Money is not the only thing that the USIRA and other acts will provide. They also seek to remove the debilitating regulatory barriers to building more clean energy infrastructure. Such barriers have ground the UK onshore wind and solar industries to a halt, so the UK now has among the lowest growth rates in the world.

Regulatory barriers are stifling investment in the UK’s clean energy transition. Onshore wind is a prominent example: tight planning restrictions and guidance on where turbines can be sited has ground the once-booming industry to a standstill.  Only two onshore wind turbines were built across England in 2022, and despite the incoming Sunak government pledging to lift the ban, only one single turbine has begun construction this year.  As onshore wind is one of the cheapest forms of electricity generation in the UK, blocking new onshore wind projects translates to higher costs for billpayers with a recent estimate putting this cost at a ‘staggering’ £182 per household last year.  This has prompted calls for the government to put onshore wind projects back into the Nationally Significant Infrastructure Projects framework which would enable them to bypass local planning requirements. As with fiscal support, regulation needs to change drastically to make the UK an attractive destination for clean energy investors.

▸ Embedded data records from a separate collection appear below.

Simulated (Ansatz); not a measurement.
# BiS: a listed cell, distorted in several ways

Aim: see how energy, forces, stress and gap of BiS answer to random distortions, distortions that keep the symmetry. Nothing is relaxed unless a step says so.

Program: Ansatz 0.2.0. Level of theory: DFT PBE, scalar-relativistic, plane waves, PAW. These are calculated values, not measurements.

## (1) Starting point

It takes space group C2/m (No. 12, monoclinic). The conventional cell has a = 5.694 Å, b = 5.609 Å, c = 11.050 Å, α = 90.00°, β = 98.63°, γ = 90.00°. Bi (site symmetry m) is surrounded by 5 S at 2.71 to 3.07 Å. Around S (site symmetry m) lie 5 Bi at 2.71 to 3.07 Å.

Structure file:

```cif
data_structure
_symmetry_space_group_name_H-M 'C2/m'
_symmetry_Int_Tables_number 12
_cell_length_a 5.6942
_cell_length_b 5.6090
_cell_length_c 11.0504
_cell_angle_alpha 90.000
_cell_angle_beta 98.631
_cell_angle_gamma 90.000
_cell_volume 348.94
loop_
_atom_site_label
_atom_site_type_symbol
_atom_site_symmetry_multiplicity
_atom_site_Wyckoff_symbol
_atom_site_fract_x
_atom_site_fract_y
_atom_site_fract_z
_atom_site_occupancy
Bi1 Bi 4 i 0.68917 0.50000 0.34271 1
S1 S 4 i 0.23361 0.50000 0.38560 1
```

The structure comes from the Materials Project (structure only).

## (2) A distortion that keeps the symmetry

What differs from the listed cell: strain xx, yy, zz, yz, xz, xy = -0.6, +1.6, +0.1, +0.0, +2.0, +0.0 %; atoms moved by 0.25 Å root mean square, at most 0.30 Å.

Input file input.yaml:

Last year’s government sought to ban ground-mounted solar farms, but even though that was taken off the table, some projects are stuck in eternal limbo as they are told to wait more than 10 years to receive a connection to the grid. In contrast, wind and solar power are both booming across Europe, in an effort to reduce reliance on imported natural gas and reduce expensive fuel bills.

Ranking of the world’s 15 largest economies in terms of annual growth in wind and solar PV capacity in 2022

The UK installed just 3 watts of onshore wind and 9 watts of solar per person in 2022, not enough to run a single low energy lightbulb.  In contrast, Finland and the Netherlands installed over 400 watts of wind and solar capacity respectively in the last year.

The UK took an early lead with renewables, and is ranked 14th in the world for installed solar PV capacity. There is more PV in the UK than in the whole continent of Africa (14.4 GW versus 11.6 GW).  However, this impressive lead is being squandered.  The UK crashed out of the top 100 countries for growth of solar PV, with capacity increasing just 4% last year, well below the global average of 22%.  Both Bulgaria and Switzerland (each with populations smaller than London) installed more than the 0.6 GW of PV that the UK managed last year.

The situation is not much better for onshore wind.  The UK is ranked 9th in the world for installed capacity, but only 43nd for growth.  Capacity increased by just O.2 GW last year (less than was added in Kazakhstan), giving a growth rate of just 1%, compared to the global average of 9%. 

Perhaps a slowdown is inevitable, as the UK invested heavily in renewables early on, and is now ‘full’ and cannot take any more capacity.  While that sounds plausible, Germany has 4 times more solar PV per person than the UK, but capacity also grew a 3 times the pace. The Netherlands is even more extreme, it has 6 times the PV capacity per person, (22.6 GW in a population of less than 20 million), and capacity grew by 50% last year.  Similarly, Sweden has recently caught the UK up in terms of onshore wind capacity, meaning it has 6x more per capita, yet capacity still grew 20% last year, 15x faster than in the UK.

Offshore wind is the one area where the UK retains its global standing.  With nearly 14 GW of capacity installed, the UK is second only to China, which now stands at over 30 GW installed.  Offshore wind is still a growth industry for the UK, with capacity increasing by 2.6 GW last year (more than the entire EU27 combined).  Of the world’s largest economies, the UK also had the second highest growth rate, increasing capacity by 23%.

The UK is falling behind with its renewable energy expansion, leavings families and businesses vulnerable to escalating bills if natural gas prices continue to move unpredictably.  As Europe capitalises on wind and solar resources to achieve energy independence and economic stability, the UK must swiftly re-evaluate and redouble its efforts towards reaching net-zero.  Dithering and delay may result in long-term economic repercussions and a diminished role in the global race towards a cleaner energy system.